Benjamin Wittes joined experts in a New York Times running commentary to discuss the challenges the new administration will face in closing Guantánamo.
Needed: A New Detentions Law
The hardest single question in closing Guantánamo is what to do with those detainees whom the government believes in good faith to be too dangerous to set free yet who could not plausibly face trial before any tribunal of which America could stand proud. Today’s Times reports that the Obama transition “appear[s] to have rejected a proposal to seek a new law authorizing indefinite detention inside the United States.”

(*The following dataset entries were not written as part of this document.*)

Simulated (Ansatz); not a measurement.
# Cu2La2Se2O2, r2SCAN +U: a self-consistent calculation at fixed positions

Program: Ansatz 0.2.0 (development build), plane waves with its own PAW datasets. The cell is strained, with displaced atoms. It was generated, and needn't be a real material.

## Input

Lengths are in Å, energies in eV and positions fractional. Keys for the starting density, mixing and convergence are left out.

Such a rejection would be a real shame. The alternatives to creating a responsible new detention authority are all bad, and establishing reasonable authority to detain the enemy in a global struggle against terrorism would be neither radical nor inconsistent with America’s constitutional traditions.
If Obama has ruled out a new detention law, he has only three options for handling the group of hard core detainees. He can the let them go and try to manage the risk they pose by means other than detention. He can keep holding them under current detention authorities, rooted in the laws of war. If he pursues this second course, then the closure of Guantánamo will be something a sham. Guantánamo will have moved and shrunk, but the policy will not really have changed much. The third possibility is to transfer lots more detainees to the custody of other countries, which might do anything from freeing them to torturing them. None of these options should be attractive to the new president.
That’s why a new detention law warrants a second look. The war on terror is a hybrid conflict with attributes of both warfare and criminal justice but all of the hallmarks of neither. Like conventional warfare, there is the need to detain the enemy outside of the criminal justice system. But global counterterrorism shares with criminal justice the issue of genuine doubt in many instances about who the bad guys really are — hence the need for due process protections carefully designed to make sure that the people we lock up are actually the dangerous terrorists we believe them to be.
A carefully drawn administrative detention law could provide for both of these needs. It could give the executive branch flexibility that the criminal justice system rightly denies it in locking up individuals who mean to do America great harm, and it could also give those accused a robust set of procedural rights designed to protect against erroneous detention.
Unless Mr. Obama is willing to take on significant new risk, not having such an administrative detention law would not mean ending extra-criminal detention. The United States and its partners will continue to act to neutralize terrorism threats. Without new legal tools, in all likelihood that means there will still be some combination of detentions abroad, under less protective law-of-war standards, detentions by proxy governments, and targeted killing. These possible outcomes would present a dubious accomplishment for human rights.